The form, structure and level of the compensation correspond to the market conditions and are oriented towards enabling the recruitment and retention of the individuals fulfilling the criteria required to manage the Company in a manner that would take into account shareholders’ interests (building the Company’s value for the shareholders) as well as prevent conflicts of interest among members of the Management Board and the shareholders. At the same time, they are structured in a manner that is transparent for the investors so as to build their confidence in the Company and enable them to express their opinions using the applicable procedures.
The disbursement of the variable components of the compensation is linked to the pre-defined, measurable management objectives that support the long-term stability of the Company and the TAURON Group.
The criteria the fulfilment of which determines obtaining of the variable components of the compensation and the level thereof are defined in accordance with the SMART methodology, i.e. they display such features as: precision, measurability, achievability, materiality and timing references.
The compensation and bonus system for both members of the Management Board of the Company as well as the key managers in force at TAURON supports the accomplishment (implementation) of the strategic goals and takes into account the determination of the compensation depending on the financial situation of the Company and the TAURON Group over one year period.
Compensation system for members of the Supervisory Board
In 2019, the system of compensation for members of the Supervisory Board of the Company defined in the Resolution of the Extraordinary GM of TAURON of 15 December 2016 on determining compensation for members of the Supervisory Board, as subsequently amended, was in force, adopted as the implementation of the provisions of the Act of 9 June 2016 on the principles for determining compensation of the management personnel of certain companies (Journal of Laws of 2016, item 1202).

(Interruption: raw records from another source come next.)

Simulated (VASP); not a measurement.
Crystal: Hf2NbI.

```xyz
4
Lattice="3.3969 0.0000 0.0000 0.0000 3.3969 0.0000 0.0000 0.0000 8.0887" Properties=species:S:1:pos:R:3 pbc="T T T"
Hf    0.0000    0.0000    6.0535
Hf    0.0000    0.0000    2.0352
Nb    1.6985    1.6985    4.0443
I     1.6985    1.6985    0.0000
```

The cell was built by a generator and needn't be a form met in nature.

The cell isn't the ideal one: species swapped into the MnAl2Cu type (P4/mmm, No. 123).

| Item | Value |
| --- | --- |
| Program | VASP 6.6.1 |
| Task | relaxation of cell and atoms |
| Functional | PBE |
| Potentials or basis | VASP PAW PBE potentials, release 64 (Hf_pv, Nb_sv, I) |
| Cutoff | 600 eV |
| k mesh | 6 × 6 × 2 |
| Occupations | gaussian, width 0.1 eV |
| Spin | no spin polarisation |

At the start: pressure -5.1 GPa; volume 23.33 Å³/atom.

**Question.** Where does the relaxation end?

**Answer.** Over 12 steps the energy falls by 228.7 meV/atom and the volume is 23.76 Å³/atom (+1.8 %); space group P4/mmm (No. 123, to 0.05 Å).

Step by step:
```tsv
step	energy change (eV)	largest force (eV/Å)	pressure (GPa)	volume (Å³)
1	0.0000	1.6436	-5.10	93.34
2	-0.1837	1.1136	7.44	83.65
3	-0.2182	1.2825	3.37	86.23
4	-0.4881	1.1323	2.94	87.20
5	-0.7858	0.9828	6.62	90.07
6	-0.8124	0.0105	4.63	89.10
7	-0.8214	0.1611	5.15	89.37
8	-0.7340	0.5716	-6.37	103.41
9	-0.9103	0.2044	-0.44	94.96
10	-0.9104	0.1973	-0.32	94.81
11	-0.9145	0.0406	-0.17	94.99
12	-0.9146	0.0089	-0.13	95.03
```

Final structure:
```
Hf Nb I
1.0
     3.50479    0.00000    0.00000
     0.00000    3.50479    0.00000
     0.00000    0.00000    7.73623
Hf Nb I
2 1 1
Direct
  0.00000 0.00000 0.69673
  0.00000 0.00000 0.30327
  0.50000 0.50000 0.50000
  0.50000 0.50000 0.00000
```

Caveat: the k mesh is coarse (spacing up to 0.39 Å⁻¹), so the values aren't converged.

In accordance with the above mentioned Resolution of the Extraordinary GM the monthly compensation of members of the Supervisory Board is determined as a product of multiplying the assessment base mentioned in Article 1(3)(11) of the Act of 9 June 2016 on the principles for determining compensation of the management personnel of certain companies, and the multiplier:
- •for the chairperson of the Supervisory Board – 1.7
- for the other members of the Supervisory Board – 1.5.
Members of the Supervisory Board are entitled to receive the compensation irrespective of the frequency of the formally convened meetings.
The compensation is not due for a month in which a member of the Supervisory Board was not present at any of the formally convened meetings, for unjustified reasons. The decision on excusing or a failure to excuse the absence of a member of the Supervisory Board at its meeting is taken by the Supervisory Board by way of a resolution.
The compensation is calculated on a pro rata basis, in relation to the number of days when the function was performed, in case the appointment or dismissal occurred in the course of the calendar month.
The Company covers the costs incurred in connection with the performance of the functions assigned to the members of the Supervisory Board, in particular: the costs of the round trip between the place of residence and the venue of the Supervisory Board’s meeting or a meeting of the Supervisory Board Committee, the costs of the individual supervision and the costs of accommodation and board.
The compensation of the members of the Company’s Supervisory Board in 2019 is presented in the following table.
# | First and last name | Period of holding the position in 2019 | Compensation (PLN ‘000) |
---|---|---|---|
1. | Beata Chłodzińska | 01.01.2019 – 31.12.2019 | 102 |
2. | Teresa Famulska | 01.01.2019 – 31.12.2019 | 90 |
3. | Jacek Szyke | 01.01.2019 – 31.12.2019 | 90 |
4. | Radosław Domagalski – Łabędzki | 01.01.2019 – 08.05.2019 | 32 |
5. | Barbara Łasak – Jarszak | 01.01.2019 – 31.12.2019 | 90 |
6. | Paweł Pampuszko | 01.01.2019 – 08.05.2019 | 32 |
7. | Rafał Pawełczyk | 08.05.2019 – 26.07.2019 | 20 |
8. | Grzegorz Peczkis | 06.12.2019 – 31.12.2019 | 6 |
9. | Jan Płudowski | 01.01.2019 – 31.12.2019 | 90 |
10. | Marcin Szlenk | 01.01.2019 – 31.12.2019 | 90 |
11. | Katarzyna Taczanowska | 08.05.2019 – 31.12.2019 | 58 |
12. | Agnieszka Woźniak | 01.01.2019 – 31.12.2019 | 90 |
Total | 790 |
The Company does not have any obligations towards the former members of the Supervisory Board due to pensions or benefits of similar nature.